Supervised Learning: Loan Default Prediction

Download the supervised learning demonstration

The Data Science supervised learning demonstration conducts loan default prediction using Lending Club data. It utilizes several files that together demonstrate the functionality of the Spectrum Technology Platform Data Science Solution in Enterprise Designer.
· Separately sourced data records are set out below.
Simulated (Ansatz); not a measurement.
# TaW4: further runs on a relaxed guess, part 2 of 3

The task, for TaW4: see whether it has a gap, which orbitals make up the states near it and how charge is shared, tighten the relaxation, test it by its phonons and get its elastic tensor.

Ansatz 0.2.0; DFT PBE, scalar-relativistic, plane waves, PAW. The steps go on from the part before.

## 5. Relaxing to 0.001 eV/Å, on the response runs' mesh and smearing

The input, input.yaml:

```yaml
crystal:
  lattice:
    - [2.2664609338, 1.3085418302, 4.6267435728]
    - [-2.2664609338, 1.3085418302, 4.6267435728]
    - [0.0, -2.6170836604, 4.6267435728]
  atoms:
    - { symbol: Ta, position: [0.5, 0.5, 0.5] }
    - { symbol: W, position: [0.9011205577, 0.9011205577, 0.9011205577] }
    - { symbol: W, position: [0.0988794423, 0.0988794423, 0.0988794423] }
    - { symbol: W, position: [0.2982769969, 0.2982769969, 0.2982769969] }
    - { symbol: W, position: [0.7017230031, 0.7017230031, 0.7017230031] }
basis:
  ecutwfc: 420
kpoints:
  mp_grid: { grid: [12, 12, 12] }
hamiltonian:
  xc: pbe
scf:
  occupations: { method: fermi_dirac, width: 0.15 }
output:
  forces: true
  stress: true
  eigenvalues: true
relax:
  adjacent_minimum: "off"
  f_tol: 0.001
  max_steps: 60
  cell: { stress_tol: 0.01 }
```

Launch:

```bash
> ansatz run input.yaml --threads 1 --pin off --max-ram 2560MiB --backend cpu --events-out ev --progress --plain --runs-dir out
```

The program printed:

Spectrum_DataScience_Supervised_Learning.zip includes the following files:

  • Spectrum_DataScience_Supervised_Learning.pdf—Documentation that walks you through how to build and use the single categorizer dataflow, the scoring dataflow, and all supporting files.
  • Data.zip—The required input files, test files, and training files for each of the included dataflows.
    • loan.csv
    • LoanStats_2016Q1.csv
    • LoanStats_2016Q2.csv
    • LoanStats_2016Q3.csv
    • testData.txt
    • testDataCollege.txt
    • testDataStable.txt
    • testDataThankful.txt
    • trainData.txt
    • trainDataCollege.txt
    • trainDataStable.txt
    • trainDataThankful.txt
    • training.xml
    • trainingCollege.xml
    • trainingStable.xml
    • trainingThanks.xml
  • Lending_Club_Demo_DF_(V12.1).zip—The dataflows for Spectrum Technology Platform 12.1.
    • LendingClub_2007_2016Q12_v121_MultipleCategorizers.df
    • LendingClub_2007_2016Q1Q2_v121_SingleCategorizer.df
    • LendingClub_2016Q3_v121_SingleCategorizer_Scoring.df
  • Lending_Club_Demo_DF_(V12.2).zip—The dataflows for Spectrum Technology Platform 12.2.
    • LendingClub_2007_2016Q12_v122_MultipleCategorizers.df
    • LendingClub_2007_2016Q1Q2_v122_SingleCategorizer.df
    • LendingClub_2016Q3_v122_SingleCategorizer_Scoring.df
  • ReadMe.txt—High-level descriptions and instructions for the previously mentioned files.

You can create your own dataflow by following the step-by-step instructions in the documentation, or you can use the included dataflows as references to confirm what the individual completed stages and dataflows as a whole should look like.